While it’s not uncommon for athletics to be disqualified from sporting events after the fact when it’s discovered they broke anti-doping rules, it’s rare when it happens to a golfer, and rarer still when it happens due to a case of “contaminated meat.”
Yet that’s what happened to Switzerland’s Mathias Eggenberger. The 25-year-old competed in last September’s World Amateur Team Championship in Mexico, finishing T-39 and helping his country finish 16th. But earlier this week, the International Golf Federation announced Eggenberger, who has since turned pro, was being retroactively DQ’d from the event.
Specifically, Eggenberger was found when taking a drug test to have a low levels of the banned substance clenbuterol, which is known to increase muscle and reduce body fat.
Where the story gets strange is the fact after an IGF’s investigation in the matter, Eggenberger was found to be at “no fault or negligence” in taking the substance. It was determined that the clenbuterol in his system came from eating meat in Mexico, one of a handful of countries that uses the drug in feeding animal livestock.

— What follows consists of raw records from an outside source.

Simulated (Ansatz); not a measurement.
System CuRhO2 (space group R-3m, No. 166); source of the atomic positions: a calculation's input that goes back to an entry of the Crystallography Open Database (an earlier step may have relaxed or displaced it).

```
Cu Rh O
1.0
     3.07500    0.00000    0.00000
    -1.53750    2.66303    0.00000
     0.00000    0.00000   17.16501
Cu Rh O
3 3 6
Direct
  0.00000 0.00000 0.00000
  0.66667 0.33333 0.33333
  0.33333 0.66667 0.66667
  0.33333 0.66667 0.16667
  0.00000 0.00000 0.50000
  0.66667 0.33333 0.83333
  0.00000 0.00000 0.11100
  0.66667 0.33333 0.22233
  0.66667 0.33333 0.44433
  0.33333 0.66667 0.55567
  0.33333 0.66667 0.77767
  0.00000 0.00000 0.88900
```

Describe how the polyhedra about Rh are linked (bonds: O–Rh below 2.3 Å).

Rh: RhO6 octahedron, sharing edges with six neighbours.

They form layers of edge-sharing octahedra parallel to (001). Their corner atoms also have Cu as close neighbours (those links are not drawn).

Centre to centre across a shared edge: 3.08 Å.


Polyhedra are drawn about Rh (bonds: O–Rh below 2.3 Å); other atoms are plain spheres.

The World Anti-Doping Agency had warned athletes in 2011 to “exercise extreme caution” in eating meat when competing in Mexico. The IGF investigation found that Eggenberger had gone to restaurants where event organizer had instructed athletes to eat.
However, the anti-doping policy specifies that regardless of the reason, the presence of the drug in an athlete’s system is deemed a violation of the policy.
Eggenberger's scores were dropped for the Swiss team, which fell to T-29.